Ramsey Lewis was just 11 years old when he first sat down with his second piano teacher, Dorothy Mendelson, and prepared to show off. Instead, Lewis was about to learn a lesson - one that would eventually make him part of jazz history.
"I was rather proud of the fact that the 88 (piano keys) were no danger to me," says Lewis, 77. "So when I went down to play for her the first time, I thought I'd dazzle her with a little (piano) footwork. She said, 'Oh, you have a lot of technique, wonderful. Now let me hear you make the piano sing.'
"And there was silence," Lewis says. "I didn't know what the hell she meant. So she sat down and played a couple bars, and it was just gorgeous."
It was Mendelson, Lewis recalls, who taught him to "think in terms of phrases" and "listen with the inner ear." He began practicing late into the evenings, learning to slow down and focus on the melody.
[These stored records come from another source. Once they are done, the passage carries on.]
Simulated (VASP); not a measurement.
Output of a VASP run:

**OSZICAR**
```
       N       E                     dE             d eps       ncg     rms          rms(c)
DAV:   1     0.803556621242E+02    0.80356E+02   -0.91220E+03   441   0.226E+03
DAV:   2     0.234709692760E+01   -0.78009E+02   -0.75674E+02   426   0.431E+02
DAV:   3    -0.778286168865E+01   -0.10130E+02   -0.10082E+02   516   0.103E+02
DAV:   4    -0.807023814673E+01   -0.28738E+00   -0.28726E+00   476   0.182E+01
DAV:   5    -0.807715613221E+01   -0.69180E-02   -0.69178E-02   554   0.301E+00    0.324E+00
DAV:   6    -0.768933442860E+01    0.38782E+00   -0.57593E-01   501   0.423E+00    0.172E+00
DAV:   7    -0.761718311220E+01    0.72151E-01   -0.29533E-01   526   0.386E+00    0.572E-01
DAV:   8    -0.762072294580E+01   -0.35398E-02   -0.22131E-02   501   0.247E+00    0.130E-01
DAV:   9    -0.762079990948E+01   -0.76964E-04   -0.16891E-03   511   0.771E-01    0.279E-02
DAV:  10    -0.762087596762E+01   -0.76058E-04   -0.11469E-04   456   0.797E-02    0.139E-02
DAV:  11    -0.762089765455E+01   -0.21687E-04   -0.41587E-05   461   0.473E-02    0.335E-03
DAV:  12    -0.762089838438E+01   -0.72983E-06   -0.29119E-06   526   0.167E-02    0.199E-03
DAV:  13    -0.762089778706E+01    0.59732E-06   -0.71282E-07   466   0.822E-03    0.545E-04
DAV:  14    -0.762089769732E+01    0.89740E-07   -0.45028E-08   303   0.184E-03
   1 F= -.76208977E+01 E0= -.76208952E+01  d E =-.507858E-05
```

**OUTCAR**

Now, 80 albums and three Grammy Awards later, the lessons still ring true, he says.
"Even now, with my group, you know, music is not unlike talking to people in an assembly hall," says Lewis, a recipient of the National Endowment for the Arts Jazz Masters Award. "You can take a half hour and get into details and technical stuff, and people will go to sleep. Or, you can take 5 to 10 minutes and simplify it into beautiful sentences - and people will give you a standing ovation. It's not the length of what you write. It's the meaning behind it."
Lewis will bring his Sun Goddess tour with his Electric Band to headline the inaugural Exit 0 International Jazz Festival, a three-day jazz event kicking off Friday, Nov. 9, and running through Sunday, Nov. 11.
Lewis and his band will play two shows - 7:30 and 9:30 p.m. - on the Main Stage inside Cape May Convention Hall on Saturday, Nov. 10. More than 100 internationally known musicians will be playing at various venues in Cape May over the weekend, including Philadelphia native and Grammy Award-winning jazz bassist Christian McBride and his quintet, Inside Straight.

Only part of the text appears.